The challenges in the market for bonds backed by commercial mortgages continue to grow.

Delinquencies are hitting new highs, and refinancing of maturing loans is tough in a sluggish economy, in which hotels face growing vacancies as business and leisure travelers cut back, and retailers struggle to attract consumers. No new CMBS deals have surfaced in more than a year, though some are said to be in the pipeline. Headlines about defaults on loans are scaring wary investors.

For sure, the situation isn't as dire as in the market for bonds backed by home loans, which stood at the heart of the credit crisis. This market - which is for mortgages that don't meet the standards set by the mortgage funding giants Fannie Mae and Freddie Mac - collapsed as falling home prices triggered a rush of downgrades and has yet to show signs of life.

Still, the CMBS market is far from healthy, prompting the Federal Reserve and the Treasury Department to extend into next year a support program that gives investors in CMBS access to cheap loans. Thursday is the deadline for the third round of loan applications under the Term Asset-Backed Securities Loan Facility, or TALF. Investors can get cheap funds to buy both existing and new CMBS. For existing bonds, the program will run until March 31, 2010, and for new bonds until June 30, 2010. The program was initially set to expire at the end of the year.

Fed support is helping stabilize prices of existing CMBS, but it can't do much about "the losses due to aggressive underwriting, overleverage and weak fundamentals," said Aaron Bryson, CMBS strategist at Barclays Capital in New York.

Delinquencies on loans due for 30 days or more have crossed the 4% mark, having doubled since March. This is the highest the rate has ever been in the CMBS market, Bryson said, noting this is still "the early stages."
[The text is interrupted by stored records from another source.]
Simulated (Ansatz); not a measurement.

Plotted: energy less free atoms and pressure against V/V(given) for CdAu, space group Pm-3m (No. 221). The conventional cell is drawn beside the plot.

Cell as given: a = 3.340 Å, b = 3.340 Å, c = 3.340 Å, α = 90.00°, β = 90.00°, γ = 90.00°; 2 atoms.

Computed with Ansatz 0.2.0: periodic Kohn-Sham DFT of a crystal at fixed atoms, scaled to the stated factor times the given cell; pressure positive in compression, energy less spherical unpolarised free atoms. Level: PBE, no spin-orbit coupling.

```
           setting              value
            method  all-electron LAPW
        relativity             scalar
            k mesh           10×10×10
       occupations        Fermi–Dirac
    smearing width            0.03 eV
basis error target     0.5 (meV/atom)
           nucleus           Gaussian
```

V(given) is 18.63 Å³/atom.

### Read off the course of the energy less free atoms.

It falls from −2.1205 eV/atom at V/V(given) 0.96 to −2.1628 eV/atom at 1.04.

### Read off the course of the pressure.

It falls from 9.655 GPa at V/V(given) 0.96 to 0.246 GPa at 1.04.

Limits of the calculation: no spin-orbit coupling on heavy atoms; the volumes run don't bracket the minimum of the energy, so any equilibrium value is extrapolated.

By December, the rate could touch 7%, according to Richard Parkus, head of CMBS research at Deutsche Bank Securities.

Due to the long lease structure, commercial loans are lagging, he said. Delinquencies typically rise for 12 months after employment begins to stabilize, so the earliest improvement would come in 2011.

That, however, is the worst-case outlook, say those who believe the economy could improve, leading to better performances of these mortgages.

A "surprising" number of borrowers would pay their mortgages "quickly" if the outlook improves, said Darrell Wheeler, head of securitization research at Citigroup.

Another positive sign he points to is that about 80% of loans due for refinancing in the first quarter were able to get deals done, albeit at higher rates. That's to be expected, he said, given the tighter credit conditions.

Yet refinancings could become a bigger problem, even if rates continue to move higher, as banks - the largest lenders in this sector - continue to limit their exposure.

Already, the market for refinancing is "highly dislocated" for loans larger than $35 million, Parkus said, noting that regional and community banks can handle only small loans.

For recently issued larger and not-so-well performing loans, "the doors are shut unless you are a REIT with a property that fits into an insurance company's portfolio with a 10-year exposure," Parkus said, referring to real estate investment trusts, which are active in the CMBS market this year.

Also, the size of the loans that need to be refinanced in the coming years will grow substantially: about $40 billion is due in 2010, $70 billion in 2011 and $80 billion in 2012, according to Barclays.

"The number goes up, and the quality comes down," Bryson said.